For me, personally, the book was simply confirmation of the way I’ve always treated my husband. And I didn’t really need the confirmation because I know the “simple rules” Dr. L states are really true and workable (assuming you are dealing with a decent, stand-up guy). I know this based on my happy marriage of 18 years compared to the unhappy (or now-extinct) marriages of some of my friends who have told me over the years that I am “too nice” to my husband. How the hell can you be “too nice” to someone you love? I think many people get into the habit of bickering and nagging. My husband and I do NOT bicker. And I do NOT nag. We have had disagreements, of course – even the odd actual arguement – but the normal course of our relationship is smooth. I think this is largely because we both try to see the other person’s side AND we both allow for imperfections.

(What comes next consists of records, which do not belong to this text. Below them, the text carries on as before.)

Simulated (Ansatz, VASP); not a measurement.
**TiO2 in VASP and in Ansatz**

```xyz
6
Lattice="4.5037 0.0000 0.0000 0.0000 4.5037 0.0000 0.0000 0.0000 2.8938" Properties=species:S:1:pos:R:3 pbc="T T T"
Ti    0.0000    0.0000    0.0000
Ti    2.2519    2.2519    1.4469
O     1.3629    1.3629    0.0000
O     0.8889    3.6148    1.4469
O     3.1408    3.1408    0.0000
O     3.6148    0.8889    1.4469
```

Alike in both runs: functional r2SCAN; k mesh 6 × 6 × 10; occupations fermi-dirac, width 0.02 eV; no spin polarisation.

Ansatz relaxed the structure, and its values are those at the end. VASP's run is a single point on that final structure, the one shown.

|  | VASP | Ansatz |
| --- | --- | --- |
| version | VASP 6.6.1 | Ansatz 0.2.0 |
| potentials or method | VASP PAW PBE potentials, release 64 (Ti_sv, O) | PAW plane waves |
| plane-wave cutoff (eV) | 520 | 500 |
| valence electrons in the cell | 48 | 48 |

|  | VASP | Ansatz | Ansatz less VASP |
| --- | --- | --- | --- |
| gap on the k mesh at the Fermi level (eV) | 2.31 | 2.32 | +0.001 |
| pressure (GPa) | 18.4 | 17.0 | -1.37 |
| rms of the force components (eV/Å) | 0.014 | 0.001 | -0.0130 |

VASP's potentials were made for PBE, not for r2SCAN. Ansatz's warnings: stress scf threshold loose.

The sex thing (which many of the book’s critics have seized upon): There are two people in a marriage. Why should the desires of the person who doesn’t want sex always trump the needs of the person who does? When were first married, my husband had a very strong sex drive – he wanted it every day, usually twice. I, meanwhile, was running a house and dealing with two babies, one of whom was disabled. I was tired. So, because I only wanted it once in while, he should do without most of the time? Instead, I made a deal with him – he could have sex on demand, but most of the time it was going to be of the quick-and-dirty variety. And, when I really was in the mood, I’d let him know and we’d get a little more inventive. When the kids were really little, I was only really in the mood a couple of times a month, yet we had 1 or 2 quickies a day. Why not? It only took 5 or 10 minutes, it didn’t hurt me in any way, and it made him happy WAY out of disproportion to the minor inconvenience to me. As the kids have grown older, I’ve gotten a lot of my own sex drive back. And, as my husband has grown older, his sex drive has slipped a bit. Currently, we do the quickie thing a couple of times a week and something a little more involved a couple of times a week. After almost 20 years we still have sex 4 or 5 times a week, which I think is pretty damned good. Now, I have a friend who was married about the same time I was. Her husband also would have liked to have sex every day. But she was tired. And my solution (which I shared with her when she complained about her husband’s constant “demands”) was too “degrading.” So, they had sex when she wanted it – every couple of months – and her husband just did without the rest of the time. She’d even get pissed if she caught him looking at porn – she almost left him once when she caught him masturbating to a borrowed skin-flick. Apparently, if she wasn’t interested, everyone in the household needed to just detach their genitals! I talked her out of leaving him (“What’s he supposed to do if you won’t give it up? Explode?”) and they are still together. But they sleep in separate rooms (because he snores) and have a cool, cordial relationship instead of a warm, loving one. Maybe it works for them. But I can’t help thinking I have the better situation.
Dr. L, in my opinion got some things wrong in this book. Specifically, her contention that these problems in marriage have grown somehow out of the women’s movement – she thinks everything can be laid at the door of our liberal society. She’s really a one-trick pony in that regard. I think these identical problems (nagging, bickering, unhappiness and disconnectedness) have always been a part of many marriages. It’s human nature to want your own needs put first and to think your own opinions more worthy of merit. But if you want to live happily with someone else you have to respect their needs and opinions, too. This is common sense, which is what this book is full of.
Unfortunately, it’s common sense as related by Dr. L – who I admit can come across as a bit of a harpy. This book, believe it or not, is much less strident than her previous ones (especially the last one about child-raising which was often downright mean. Currently her show has been leaned towards marriage questions – obviously to give her the chance to hawk the book. I’m finding that somewhat annoying. And her advice to callers hasn’t been quite so balanced as her advice in the books. She’s leaned a little too far to the side of the men, in my opinion. Last week she took two very similar calls – one from a girl who was afraid her boyfriend was going to buy her an engagement ring she wouldn’t like, and one from a woman whose feeling were hurt because she had given her husband a gift he didn’t like. The girl was told to learn to love her ugly engagment ring because it came from her boyfriend’s heart. The other woman was told to “get over it” and give her husband a different gift if he didn’t like the first one!
But the book isn’t like that. It’s much more nuanced than you’d give it credit for if you’ve only heard her on her show – where, frankly, she’s often not at her best. All right, all right – on her show, she’s often a judgmental, mouth-breathing, snap-tempered lunatic. But the book has some good points and good suggestions – especially if you apply the advice across both genders. Basically what Dr. L is saying in the book is this: realize that your spouse is not you. He or she is a separate person with separate feelings and perceptions. And his or her feelings and perceptions are not wrong, they’re just different from yours. And that is good advice, whoever it originates from.